Connie is a graduate student in American History. She is searching for an unique primary source for her dissertation. She finds it in her grandmother's house. A key wrapped in paper with the name Deliverance Dane written on it. She sets off on her quest to find out more about Deliverance Dane, and find her physick book. Along the way we learn more about who Deliverance Dane was, and what her role in the Salem Witch Trials was.
This was one of the books I read for my Historical Fiction course. I really liked the idea for this book, that perhaps someone accused of witchcraft during the Salem Witch Trials was actually guilty of witchcraft. I did not think this story was conveyed in the best way. I did not like the dual story--Connie's in the 1990's and Deliverance's in the 1690's. I found it jarring to go back and forth between the eras, and for me, it interrupted the flow of the story. I would have liked it better if it had only been Deliverance Dane's story.

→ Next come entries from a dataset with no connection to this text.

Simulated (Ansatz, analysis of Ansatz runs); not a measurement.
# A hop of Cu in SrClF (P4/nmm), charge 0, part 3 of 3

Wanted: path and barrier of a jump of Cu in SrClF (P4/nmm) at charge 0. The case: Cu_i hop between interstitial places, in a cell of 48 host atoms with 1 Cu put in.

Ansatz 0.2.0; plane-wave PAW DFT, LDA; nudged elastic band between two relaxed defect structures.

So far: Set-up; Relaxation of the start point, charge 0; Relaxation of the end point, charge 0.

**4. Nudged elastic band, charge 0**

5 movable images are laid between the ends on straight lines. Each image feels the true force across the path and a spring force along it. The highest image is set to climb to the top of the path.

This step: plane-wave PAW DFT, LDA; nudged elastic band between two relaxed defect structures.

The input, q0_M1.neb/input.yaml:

Because I was distracted with going back and forth in time, I didn't feel engaged in this story. It didn't feel like it was real with some of the fantastical elements, and moving between the two stories prevented immersion in the world, which would have made some of the fantastical parts more believable. It also prevented the level of character development I would have hoped for. I would recommend reading different stories about the Salem Witch Trials. I am interested to try Howe's Historical Fiction book: The House of Velvet and Glass, because I want to try her writing when it focuses on one story, in one time period, and find out if that helps me enjoy her writing.